We have been compiling a series of articles about Craighouse and planning policy, which we will put permanently on the menu under “planning” for people to access. When the application goes in, there will be 21-28 days for the public to put in planning objections to the plans. It is best if these objections are put in terms of the material planning considerations – as this is what the planners must consider. We hope that these articles will help people get to know some of the policies and introduce the key documents. We will also make available our own objection letter when the time comes.
It is interesting to note that these important protections on the site – the designations and what is said in the Edinburgh City Local Plan – were not presented to the general public by the Craighouse Partnership on their exhibition boards at the two sets of exhibitions they held.
What becomes abundently clear when compiling and researching these articles is just how against policy the proposals are.
The Craighouse Partnership’s development proposals are contrary to the Edinburgh and Lothians Structure Plan, the Edinburgh City Local Plan, National Planning Policies and local policy documents.
Craighouse has not been identified for new-build housing through the Development Plan process even though the plan was only adopted in 2010.
This, therefore, is a speculative application.
Craighouse is a spectacular green hill-top site on one of Edinburgh’s famous seven hills.
It contains Grade-A buildings of national significance set in beautiful rolling parkland and woodland grounds designated of Great Landscape Value. The site is in a Conservation Area, contains a Local Nature Reserve and most of the site is protected as Local Nature Conservation Site.
As Historic Scotland observes above, the site is remarkably and unusually unspoilt, and, as such, particularly special and worth preserving. It is of huge amenity value to local people and citywide, has fabulous (and protected) views and is visible in views from all over the city. The site has enjoyed public access to the site for decades.

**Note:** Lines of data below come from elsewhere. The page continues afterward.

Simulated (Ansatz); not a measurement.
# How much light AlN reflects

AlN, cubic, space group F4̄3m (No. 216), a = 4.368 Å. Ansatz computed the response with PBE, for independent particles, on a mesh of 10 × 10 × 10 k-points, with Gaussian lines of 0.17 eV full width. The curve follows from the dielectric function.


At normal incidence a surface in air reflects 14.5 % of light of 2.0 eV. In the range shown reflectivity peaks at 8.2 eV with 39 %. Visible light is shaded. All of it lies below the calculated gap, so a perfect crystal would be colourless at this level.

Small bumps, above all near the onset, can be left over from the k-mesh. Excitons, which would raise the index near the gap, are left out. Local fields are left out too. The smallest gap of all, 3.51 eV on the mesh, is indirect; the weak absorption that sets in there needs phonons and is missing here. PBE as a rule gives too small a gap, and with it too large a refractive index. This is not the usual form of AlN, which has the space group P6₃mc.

These are the protections that cover all or parts of the site the Craighouse Partnership want to develop:
- Grade A listed buildings of national significance and their setting
- Designated Area of Great Landscape Value
- Open Space
- Conservation Area
- Local Nature Conservation Site/Local nature reserve
- The whole site is a Candidate for Special Landscape Area (SLA) in the new Edinburgh Local Plan
The Edinburgh City Local Plan
What is being proposed for Craighouse is, as we said above, contrary to the Edinburgh and Lothians Structure Plan, the Edinburgh City Local Plan, National Planning Policies and local policy documents.
Craighouse has not been identified for new-build housing through the Development Plan process even though the plan was only adopted in 2010. It is a candidate for Special Landscape Area (SLA) in the new plan which is due to be adopted in a few years.
This policy seeks to protect all open spaces, both public and privately owned, which contribute to the amenity of their surroundings and the city, which provide or are capable of providing for the recreational needs of residents and visitors or which are an integral part of the city’s landscape and townscape character and its biodiversity… It will be more important to protect open spaces in the future, as the population of parts of the city increases and brings added pressure on existing resources.
The Craighouse Partnership likes to argue it is now private land. However, the Edinburgh Local Plan states very plainly that both public and private land designated Open Space should be protected. The Craighouse Partnership knew this when they bought the site. We will be returning to the Edinburgh Local Plan and examining the numerous policies contravened by these proposals in subsequent articles.
Conservation Area Character Appraisal
The Craiglockhart Hills Conservation Area Character Appraisal is a very important document in planning terms and will inform the decision-making process so we will be referring to this a lot in coming articles:
“The protection of an area does not end with conservation area designation…The planning authority and the Scottish Executive are obliged to protect conservation areas from development that would adversely affect their special character.”
Here are a few quotes from the Craiglockhart Hills Conservation Area Character Appraisal gives you a flavour of just how important and unique this site is, the character that must be protected – exemplified by Craighouse as a whole – and just why this site is so heavily protected:
From the Craiglockhart Hills Conservation Area Character Appraisal.
“ a mosaic of habitats which are exceptional within a city environment”
“significant cluster of Victorian institutions…within a very high quality landscape and topographical setting”
“The Craighouse site retains its superb open aspects, most notably, from the east”
“extensive panoramic views of Edinburgh, across the Firth of Forth and to the hills beyond.”
“Views to the Hills from Arthur’s Seat, Calton Hill, Blackford Hill and Edinburgh Castle are also spectacular”
“high quality Victorian buildings are set against a predominantly wooded hill, the woodlands emphasising the visual prominence of the site over the local surrounding area”
This survey was undertaken to survey areas under threat from development and its findings are also considered important in terms of planning and decision-making. It says:
“Craighouse is significant as the site of Old Craig, for the buildings of the Royal Edinburgh Asylum and its associated social history…but perhaps most of all for its presence in views within Edinburgh and its accessibility to the people of the locality”
Conclusion – for now
We hope that serves as some introduction to how important Craighouse is in planning terms and some of the documents we will be looking at in subsequent articles.
Allowing the proposed excessive new-build development over the protected landscape of such an important site would set a precedent that would affect the future of every green and historic site across Edinburgh.
Craighouse is no ordinary site. It is unusually unspoilt historic site of Great Landscape Value on Edinburgh’s seventh hill and a key feature of our city. This fabulous historic green hill site must be preserved.